9. The method according to claim 8, wherein the method has the step of: predefining at least one attenuation value of the attenuation and the different receiver positions of the receivers, and wherein the method has the step of: respectively calculating the comparison reception signal strength values for the different possible tool positions including the different possible tool orientations, of the tool inside the position region, on the basis of the at least one predefined attenuation value of the attenuation and the predefined different receiver positions of the receivers.

10. The method according to claim 1, wherein the transmitted signal is attenuated by a further tool and has the transmitter information for taking into account the attenuation caused by the tool, wherein a further transmitter is mechanically connected to the further tool, wherein the further transmitter wirelessly transmits a further signal, wherein the transmitted further signal is attenuated by the further tool and the tool and has a further item of transmitter information for taking into account the attenuation caused by the further tool, wherein the method has the step of: capturing a respective further reception signal strength value of the transmitted further signal at the receivers, and wherein step b) comprises: determining the tool position of the tool on the basis of the captured reception signal strength values and the received transmitter information for taking into account the attenuation caused by the tool, and determining a further tool position of the further tool on the basis of the captured further reception signal strength values and the received further transmitter information for taking into account the attenuation caused by the further tool; respectively determining a degree of positioning accuracy for the determined tool position of the tool and for the determined further tool position of the further tool; maintaining, for the one tool with a higher degree of positioning accuracy, the determined presence of the one tool inside the tool position region and/or the determined one tool position of the one tool; and determining, for the other tool with a lower degree of positioning accuracy, the presence of the other tool inside the tool position region and/or the other tool position of the other tool taking into account the attenuation caused by the one tool at the determined one tool position.
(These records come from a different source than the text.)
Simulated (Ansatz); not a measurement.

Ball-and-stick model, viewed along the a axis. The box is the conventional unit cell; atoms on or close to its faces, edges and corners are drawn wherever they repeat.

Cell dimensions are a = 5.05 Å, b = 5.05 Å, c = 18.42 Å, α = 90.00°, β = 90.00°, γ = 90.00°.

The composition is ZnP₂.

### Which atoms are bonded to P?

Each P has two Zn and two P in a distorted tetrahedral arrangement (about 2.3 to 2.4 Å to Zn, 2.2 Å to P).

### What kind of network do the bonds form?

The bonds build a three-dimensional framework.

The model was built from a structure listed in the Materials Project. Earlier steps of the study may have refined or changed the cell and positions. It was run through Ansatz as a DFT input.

11. A method for a method to determine a presence of a motor-driven tool inside a tool position region and/or a tool position of the tool, wherein a transmitter is mechanically connected to the tool, wherein the transmitter wirelessly transmits a signal, wherein the transmitted signal is attenuated by the tool and has an item of transmitter information for taking the attenuation into account, according to claim 1, wherein the method comprises the step of: providing at least an item of attenuation information based on at least an attenuation value of the attenuation, wherein the attenuation information is assigned an identifier of the transmitter and/or the tool, or an item of identifier information corresponding to the identifier, wherein the transmitter information has the identifier or the identifier information.

12. A system for determining a presence of a motor-driven tool inside a tool position region and/or a tool position of the tool, wherein a transmitter is mechanically connected to the tool, wherein the transmitter wirelessly transmits a signal, wherein the transmitted signal is attenuated by the tool and has an item of transmitter information for taking the attenuation into account, the system comprising: receivers, wherein the receivers are each designed to wirelessly receive the transmitted signal and to be arranged at different receiver positions; a capture device, wherein the capture device is designed to capture a respective reception signal strength value of the transmitted signal at the receivers; and a determination device, wherein the determination device is designed to determine the presence of the tool inside the tool position region and/or the tool position of the tool on the basis of the captured reception signal strength values and the received transmitter information for taking the attenuation into account.

13. The system according to claim 12, further comprising: the tool; and the transmitter, wherein the transmitter is designed to wirelessly transmit the signal, and wherein the tool and the transmitter are designed to be mechanically connected to one another.

14. A motor-driven tool and transmitter, comprising: a mechanical connection of the tool and the transmitter to one another, wherein the transmitter is designed to wirelessly transmit a signal, wherein the transmitted signal is attenuated by the tool and has an item of transmitter information for taking the attenuation into account, and wherein the transmitter information has at least one attenuation value of the attenuation and/or respectively assigned comparison reception signal strength values for different possible tool positions including different possible tool orientations, of the tool inside a tool position region.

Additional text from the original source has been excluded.